I'm a rebel. If I don't think I should pay tax on something I am not going to put it on my list (if we had such a tax). California used to have a Shelf Tax and they did away with it about 30 or 40 years ago. That meant all stores and vendors had to pay a tax for every product sitting on a shelf and in a warehouse because the products were considered an asset.

I'm not sure if California still has a Business Property Tax. I think they do, but I don't pay any attention to it. I think my CPA writes down the same numbers every year. For the Business Property Tax we have to pay tax based on the value of our tools, copy machine, fax, computer, etc. (if the tax still exists).

We are taxed to death. For multi-unit rental properties we have to pay a property tax ( of course), business license tax for the property, business license tax for the coin washers & dryers, Hud Inspection tax and Fire Department Inspection Tax. The number of taxes on telephone and utility bills is astounding. It is time for a tax rebellion, but who will we rebel against?
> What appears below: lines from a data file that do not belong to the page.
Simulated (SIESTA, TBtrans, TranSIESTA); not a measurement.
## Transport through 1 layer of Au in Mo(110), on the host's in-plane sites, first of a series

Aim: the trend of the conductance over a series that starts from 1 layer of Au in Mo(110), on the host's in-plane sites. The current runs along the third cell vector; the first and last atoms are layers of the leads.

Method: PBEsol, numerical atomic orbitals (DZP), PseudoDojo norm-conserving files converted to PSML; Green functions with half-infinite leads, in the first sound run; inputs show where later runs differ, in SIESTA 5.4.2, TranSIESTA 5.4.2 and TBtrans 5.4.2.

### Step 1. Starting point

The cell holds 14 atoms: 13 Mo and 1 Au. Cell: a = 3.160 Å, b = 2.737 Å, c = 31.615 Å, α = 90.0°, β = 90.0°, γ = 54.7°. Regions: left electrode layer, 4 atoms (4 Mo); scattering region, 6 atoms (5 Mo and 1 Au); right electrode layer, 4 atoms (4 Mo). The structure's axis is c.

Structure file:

For my plumbing company, we have to pay a business license tax up to $350 for every city we work in and then we have to pay a $3,000 lead tax every year because some plumbing parts require the use of lead for their manufacturing. These type of taxes, in addition to all the other taxes, make me sick.

Why did you get me started on taxes?

What type of program could you use to make a list of your tangible assets? I would probably use MS Word with and create a two column table.